Sometimes this means curricula that explicitly cover social and emotional topics. Tools for Getting Along, from the University of Florida, has elementary school students doing lessons on how to solve social problems with classmates.
The Brainology curriculum teaches middle schoolers the basics of neuroscience, like the idea that the brain is like a muscle that gets stronger with practice. This is based on research by Stanford University psychologist Carol Dweck that learning these facts can increase students' motivation to work hard in class.
There is also evidence supporting whole-school approaches, like Responsive Classroom, which changes how teachers and administrators do discipline.
Tooley and Bornfreund argue educators should be paying more attention to how schools are building these skills at all ages, and even holding them accountable for it. "Our goal is to get state and federal policymakers thinking about how to encourage more emphasis on these skills," says Tooley.
This doesn't mean more high-stakes tests. When it comes to assessing individual students on attributes like grit, for example, "we're not there yet," Tooley tells NPR Ed.
Instead, she argues, the best tack is to hold entire schools accountable for creating atmospheres that instill or support these qualities. This can be done using tools like school climate surveys and sharing the information publicly.

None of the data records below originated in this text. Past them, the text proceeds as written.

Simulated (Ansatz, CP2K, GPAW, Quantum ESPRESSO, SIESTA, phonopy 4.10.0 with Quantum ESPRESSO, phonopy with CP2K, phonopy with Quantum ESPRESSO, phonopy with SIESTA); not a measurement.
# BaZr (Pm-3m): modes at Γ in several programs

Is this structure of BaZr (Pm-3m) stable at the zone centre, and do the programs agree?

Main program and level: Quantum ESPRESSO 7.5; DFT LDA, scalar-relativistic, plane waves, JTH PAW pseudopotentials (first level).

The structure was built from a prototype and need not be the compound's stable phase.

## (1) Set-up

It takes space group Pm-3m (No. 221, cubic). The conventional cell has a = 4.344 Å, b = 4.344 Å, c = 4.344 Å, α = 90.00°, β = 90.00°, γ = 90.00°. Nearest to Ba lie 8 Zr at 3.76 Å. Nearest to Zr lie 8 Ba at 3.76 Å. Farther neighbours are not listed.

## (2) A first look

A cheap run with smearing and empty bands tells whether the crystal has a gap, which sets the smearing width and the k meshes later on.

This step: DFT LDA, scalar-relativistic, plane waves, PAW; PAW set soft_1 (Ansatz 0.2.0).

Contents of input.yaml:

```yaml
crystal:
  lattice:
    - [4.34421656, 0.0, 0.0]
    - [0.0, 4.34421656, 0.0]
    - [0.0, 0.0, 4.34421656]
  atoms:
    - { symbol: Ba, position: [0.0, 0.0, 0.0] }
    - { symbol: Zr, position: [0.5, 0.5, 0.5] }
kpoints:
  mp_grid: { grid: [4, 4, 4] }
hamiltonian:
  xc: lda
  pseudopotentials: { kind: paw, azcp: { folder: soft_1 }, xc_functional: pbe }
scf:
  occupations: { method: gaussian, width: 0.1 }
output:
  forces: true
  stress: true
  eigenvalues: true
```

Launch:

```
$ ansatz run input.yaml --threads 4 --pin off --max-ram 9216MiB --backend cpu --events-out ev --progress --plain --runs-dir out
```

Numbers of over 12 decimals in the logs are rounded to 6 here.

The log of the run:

It's a good time to have this conversation. Most states, and the federal government, have expanded access to preschool in the last year. To evaluate those programs, they use a wide palette: classroom observation, self-reporting, and more.
This report suggests importing some of that more holistic approach to accountability into the higher grades. This doesn't mean replacing an emphasis on academic rigor with something fuzzy and hard to quantify. "It's a false choice," says Tooley. Schools can and should be doing both.